It is a good tradition and good way to look back at the year.
Indeed, 2016 has been a year of change.
We started the year with the little boss still learning to walk and pulling us along as she walks (oh, such back breaking business 😂).. and suddenly, 2016 came to an end, and she's a proper little girl, always running and zooming around.
I have lost count of the number of business trips I've made in 2016 so I scrolled back to look at the Dayre entries and counted.. approximately 12.
In some months I made 3 trips, some months 2, some 1 and some none.
The number of trips I've taken is probably nothing as compared to that of my bosses.
I am thankful for the assignment change, for my wonderful bosses and team, for a job I enjoy doing.. but most importantly I'm thankful for the wonderful support I have at home.
Daddy day/night care, complete with daily updates of goofy pictures, loving pictures, and even #ootd pictures that I ask him to take.
Updates from my FIL, my dad and sister, and knowing that things at home are well taken care of by our helper.
And our darling little girl, who always welcomes me home with the biggest hug.
There were really rough patches, like in June.. straddling between business trips, a very sick baby, and also sick husband and helper.
There was no other way to go through it, except to dig deeper, and dig further.
Therein lies more strength and more resilience you might not know exist.
But they do.
And even when you find yourself running out of steam, there is love, and family.
Sending Clarissa to preschool was one of the "first" biggest decisions we had to make as parents.
I have never thought I'd send my child to school before she turns three.
I remember my first day in school, I was five and I was brave. I waved goodbye to my mom, and walked into the classroom without looking back.
I remember looking at my wailing classmates, wondering why they had to cry.
And here's our little trooper, at 19 months young, barely two, standing at the sidelines, quietly observing the surroundings before deciding on her own to join the assembly.
I'm not a drama queen but I actually felt like tearing when she stepped into the crowd on her own, before turning back to see if we were still standing outside.
My nose still feels funny when I see this picture, and the look of delight that said, "Hey Daddy and Mummy! There you are!" when she saw us.
I am so proud of her, for being so brave, and for doing something I do not think I can do at her age.
Despite the weekly to biweekly to monthly battles with colds and flu and even HFMD, going to school is the right decision.
She enjoys school very much, adores her teachers and friends, and comes home with songs and dances to show, and stories to tell.
Suddenly she is speaking longer phrases, and complete sentences.
Suddenly she can sing the entire song of Twinkle twinkle little star in both English and Mandarin.
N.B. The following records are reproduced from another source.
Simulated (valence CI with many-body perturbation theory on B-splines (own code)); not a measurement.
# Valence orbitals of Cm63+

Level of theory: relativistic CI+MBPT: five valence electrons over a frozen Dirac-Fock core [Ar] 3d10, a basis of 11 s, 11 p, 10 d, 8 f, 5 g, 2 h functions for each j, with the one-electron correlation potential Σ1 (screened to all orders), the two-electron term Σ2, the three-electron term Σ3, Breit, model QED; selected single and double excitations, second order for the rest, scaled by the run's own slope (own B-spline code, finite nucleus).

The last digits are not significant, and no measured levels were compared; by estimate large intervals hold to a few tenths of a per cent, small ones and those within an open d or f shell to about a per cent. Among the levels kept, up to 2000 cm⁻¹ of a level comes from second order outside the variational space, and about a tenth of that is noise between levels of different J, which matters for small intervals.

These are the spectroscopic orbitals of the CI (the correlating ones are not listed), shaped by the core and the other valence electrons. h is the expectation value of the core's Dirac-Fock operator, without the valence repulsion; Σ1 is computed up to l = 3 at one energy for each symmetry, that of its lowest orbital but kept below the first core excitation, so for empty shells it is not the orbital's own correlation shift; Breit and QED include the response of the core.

I love communicating with her, even though she can be quite bossy. 😅
Despite the crazy schedules, I'm glad we've managed to stay connected with our family and close friends.
People who dote on Clarissa, who are genuinely interested to know how I am doing, who willingly let Clarissa use up their ultra balls.. I'm so grateful.
It takes effort, but I really prioritise family and friends who matter, and I'm glad I've stayed in touch with everyone of them, and am thankful that they have been so accommodating.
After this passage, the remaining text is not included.